While Spark continues to thrive as the main big data processing framework for batch and streaming, alternatives emerging from the 1970s actor model and the reactive manifesto are gaining notoriety. Akka is widely known in the Scala community and on March 2016 Confluent released its library Kafka Streams.

One of the main problems of Spark for me is Scaling. Much of the time we are just tweaking executor characteristics: the number of them, its memory... And if the data volume is changing from day to day, either we are using way more resources than needed or the application just fails (depending on the app workload). If this is a nightmare just with batch jobs, in streaming I can't start imagine the situation.
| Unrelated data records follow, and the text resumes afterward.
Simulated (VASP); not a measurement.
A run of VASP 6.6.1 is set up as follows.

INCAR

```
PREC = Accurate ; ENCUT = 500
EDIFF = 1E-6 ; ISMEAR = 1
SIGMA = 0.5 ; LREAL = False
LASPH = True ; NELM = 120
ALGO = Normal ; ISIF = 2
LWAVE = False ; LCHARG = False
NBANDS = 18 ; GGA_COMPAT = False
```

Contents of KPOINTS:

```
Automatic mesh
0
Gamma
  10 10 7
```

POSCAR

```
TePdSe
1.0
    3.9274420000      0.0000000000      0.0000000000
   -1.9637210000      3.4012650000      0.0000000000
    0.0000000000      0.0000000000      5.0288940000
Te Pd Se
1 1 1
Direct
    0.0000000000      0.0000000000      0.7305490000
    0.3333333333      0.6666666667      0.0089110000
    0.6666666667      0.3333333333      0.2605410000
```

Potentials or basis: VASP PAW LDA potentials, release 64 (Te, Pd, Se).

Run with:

Thats a very big issue and was one of the main reasons I've started processing libraries that scale-up and down automatically without causing me a headache. Keep in mind that since in my work have MapR, we are tied to their supported ecosystem pack.

This is, at the time of writing and regarding to streaming:

  • Spark 2.3.1
  • Flume 1.8
  • Kafka-streamsish (Since it is a library and they "support" kafka 1.1.1, we can use it)

I've chosen to explore kafka-streams, and it has a nice feature out-of-the-box: Exactly-once processing (YAAAAY!). Since we don't need fancy analytics on our data, it can be a nice candidate.

The bad thing: it does not scale-up and down automatically, rather you have to implement some logic to do so (via metrics). I'll will have to tackle that in a later post.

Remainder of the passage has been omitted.